Editor’s Pick: Grass Living Room Fort
May 4, 2011
The internet is lousy with mobile architecture: on any given day, it’s a sure bet that any design blog will be featuring a sleek beach “camping” pod or two. The future seems belongs to those who build mobile. But we’d like to offer a revision to that platitude: it belongs to those who build inexpensively mobile.
Rome-based research and architecture office altro_studio seems to agree. Its Lawn House, a prototype for a lightweight, collapsable domestic assembly, costs just $3.60 per square foot to build.

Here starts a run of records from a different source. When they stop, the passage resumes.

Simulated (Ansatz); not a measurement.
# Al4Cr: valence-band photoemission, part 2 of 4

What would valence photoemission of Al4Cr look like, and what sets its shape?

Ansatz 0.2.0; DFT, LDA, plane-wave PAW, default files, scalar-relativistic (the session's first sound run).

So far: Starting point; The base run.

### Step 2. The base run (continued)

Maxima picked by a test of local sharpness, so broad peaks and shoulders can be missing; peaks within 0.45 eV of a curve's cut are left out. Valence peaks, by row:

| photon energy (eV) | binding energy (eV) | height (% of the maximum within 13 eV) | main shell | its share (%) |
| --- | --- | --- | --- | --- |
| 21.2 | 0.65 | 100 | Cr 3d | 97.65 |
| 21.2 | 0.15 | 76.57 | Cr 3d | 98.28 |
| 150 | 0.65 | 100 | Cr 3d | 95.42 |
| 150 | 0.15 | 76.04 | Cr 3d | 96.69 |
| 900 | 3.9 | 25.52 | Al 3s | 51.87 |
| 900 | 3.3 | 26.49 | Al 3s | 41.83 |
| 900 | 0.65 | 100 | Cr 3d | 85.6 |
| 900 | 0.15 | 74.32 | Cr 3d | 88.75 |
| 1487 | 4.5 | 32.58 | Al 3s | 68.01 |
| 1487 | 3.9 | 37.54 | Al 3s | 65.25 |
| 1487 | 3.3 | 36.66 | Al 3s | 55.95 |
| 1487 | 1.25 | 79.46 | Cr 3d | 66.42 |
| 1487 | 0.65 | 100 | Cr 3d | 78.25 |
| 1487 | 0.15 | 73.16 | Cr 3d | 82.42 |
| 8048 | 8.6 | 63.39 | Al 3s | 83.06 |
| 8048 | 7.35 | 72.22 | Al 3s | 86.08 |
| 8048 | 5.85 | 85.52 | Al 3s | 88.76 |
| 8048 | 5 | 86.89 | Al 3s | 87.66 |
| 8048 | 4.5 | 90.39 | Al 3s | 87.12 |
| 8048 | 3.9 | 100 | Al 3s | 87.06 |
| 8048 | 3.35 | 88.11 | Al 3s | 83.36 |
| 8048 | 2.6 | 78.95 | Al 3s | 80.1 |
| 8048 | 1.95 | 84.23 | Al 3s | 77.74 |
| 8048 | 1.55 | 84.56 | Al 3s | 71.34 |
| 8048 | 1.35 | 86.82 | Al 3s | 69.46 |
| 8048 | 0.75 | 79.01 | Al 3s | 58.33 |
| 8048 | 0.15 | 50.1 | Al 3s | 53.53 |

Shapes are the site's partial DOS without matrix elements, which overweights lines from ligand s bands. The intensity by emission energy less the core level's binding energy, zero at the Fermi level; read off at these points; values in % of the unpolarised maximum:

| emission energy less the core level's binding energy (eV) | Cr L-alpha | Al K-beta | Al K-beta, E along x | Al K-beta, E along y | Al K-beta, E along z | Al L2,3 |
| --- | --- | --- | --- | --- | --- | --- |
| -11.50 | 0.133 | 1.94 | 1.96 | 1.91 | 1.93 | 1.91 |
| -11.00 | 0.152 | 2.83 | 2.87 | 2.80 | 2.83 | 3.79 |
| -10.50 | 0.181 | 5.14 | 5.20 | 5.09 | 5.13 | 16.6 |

The Lawn House is, essentially, a steel frame covered in plastic trays that hold 3cm of sod (an excellent insulator). Hence the trapezoidal shape: it was chosen to perpetuate water drainage. The two short ends of the trapezoid offer cross-ventilation when the doors are opened. A set of PV panels are anchored to the southern side of the structure. Says the studio, they imagine the Lawn House in use as any number of things: a tent, temporary home, storage space, travelling exhibition system, office, or advertising device.
It’s a simple structure that could potentially host a complex set of technological systems, comments altro_studio principle Anna Rita Emili, who adds that “we’re firmly convinced that architecture is a perfect synthesis of science and art.”
She continues, in a recent interview, that “I would define our architecture as kinetic and brutalist. Kinetic because it is based on the real and actual movement of architectural parts into space, but also as a reminder of a very important, albeit little known, Italian art trend of the ‘60s called cine-visual art. Brutalist because all our designs feature simple, pure, essential forms, poor, inexpensive materials, simple technologies, that however become complex with the application of automated systems.”
“Architecture,” says Emili, is a “self-sufficient instrument used by people people living all over the world. For us is important, for example, to consider catastrophic possibilities as a jumping-off point in thinking about energy and new technology.”